Calif. Grower Interfered With Union Election

FRESNO, Calif. (CN) — California's farm labor board upheld a ruling that the state's largest tree fruit grower interfered with its employees' election on whether to decertify the United Farm Workers as their union representative.

The Agricultural Labor Relations Board voted unanimously Friday to uphold an administrative law judge's decision to nullify a 2013 petition by workers for Gerawan Farming of Fresno to reject the United Farm Workers of America as their bargaining representative.

The board found that Gerawan tainted the election process, making it impossible to know the true sentiments of the employees.

"Although we affirm the ALJ's [administrative law judge's] conclusion that Gerawan did not instigate the decertification effort, we agree that Gerawan improperly inserted itself into the campaign," the board wrote in a 276-page Decision and Order.

Gerawan allowed employees who favored breaking from the union to gather signatures during work time and illegally granted a wage increase during the decertification campaign to win the favor of the workers, the board said.

"Gerawan did not discipline signature gatherers for missing work, but continued to enforce its absence policies among the rest of the crew," the board found.

Gerawan gave the anti-union campaign's leader, Silvia Lopez, a "virtual sabbatical" to conduct the decertification effort and helped arrange for the decertification petitioners to travel by bus to Sacramento to protest the dismissal of the first decertification petition, the board said.

"Given the totality of the circumstances and Gerawan's unlawful actions, we conclude that it is impossible to know whether the signatures gathered in support of the decertification petition represented the workers' true sentiments," the board said.

The dispute between Gerawan and the UFW dates back to 1992, when the union began to represent the farmworkers but was unable to negotiate a contract with Gerawan.

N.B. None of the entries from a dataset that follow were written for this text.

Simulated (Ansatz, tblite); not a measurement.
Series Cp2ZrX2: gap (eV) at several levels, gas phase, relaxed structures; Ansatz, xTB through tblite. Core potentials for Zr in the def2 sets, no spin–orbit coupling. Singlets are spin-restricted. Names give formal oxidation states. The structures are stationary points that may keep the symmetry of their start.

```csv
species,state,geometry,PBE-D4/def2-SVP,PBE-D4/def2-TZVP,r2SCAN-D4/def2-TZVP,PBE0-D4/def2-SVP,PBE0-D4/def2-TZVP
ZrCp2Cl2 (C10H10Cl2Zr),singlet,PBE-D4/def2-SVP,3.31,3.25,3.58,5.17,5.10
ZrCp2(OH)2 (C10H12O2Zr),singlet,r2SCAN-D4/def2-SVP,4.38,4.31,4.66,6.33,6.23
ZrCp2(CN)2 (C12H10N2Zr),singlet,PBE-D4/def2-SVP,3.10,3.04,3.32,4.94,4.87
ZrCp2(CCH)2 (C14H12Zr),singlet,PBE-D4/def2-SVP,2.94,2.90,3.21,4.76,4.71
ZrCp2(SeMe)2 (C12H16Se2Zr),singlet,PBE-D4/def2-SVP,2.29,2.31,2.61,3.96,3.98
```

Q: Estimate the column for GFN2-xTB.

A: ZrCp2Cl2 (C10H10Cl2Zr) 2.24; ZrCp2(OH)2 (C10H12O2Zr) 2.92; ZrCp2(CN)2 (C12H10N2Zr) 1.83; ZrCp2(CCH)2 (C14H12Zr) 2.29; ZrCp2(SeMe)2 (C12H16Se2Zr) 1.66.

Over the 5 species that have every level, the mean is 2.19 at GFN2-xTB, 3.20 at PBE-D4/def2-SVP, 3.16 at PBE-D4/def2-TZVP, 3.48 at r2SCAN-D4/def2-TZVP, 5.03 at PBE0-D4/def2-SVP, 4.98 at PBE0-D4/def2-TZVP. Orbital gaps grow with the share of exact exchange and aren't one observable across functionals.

The family-owned company claims the union abandoned the workers for nearly two decades, to re-emerge in 2012 to try to negotiate a new labor contract.

On Oct. 25, 2013, Lopez filed a petition to decertify the UFW from representing the company's workers. Gerawan workers held an election several weeks later, but the several thousand ballots cast were impounded after complaints were made that Gerawan had unduly influenced the workers.

The board's April 15 ruling sets aside the election.

Gerawan said it will appeal.

"In its decision to destroy the ballots, the board ignores the desires of workers to determine their own economic future," the company said in a statement. It said it would welcome a new election supervised by board Chairman William Gould.

"We truly want the workers to have a say since the last time they were asked their opinion was in 1990," the company said.

The UFW did not immediately respond to a request for comment.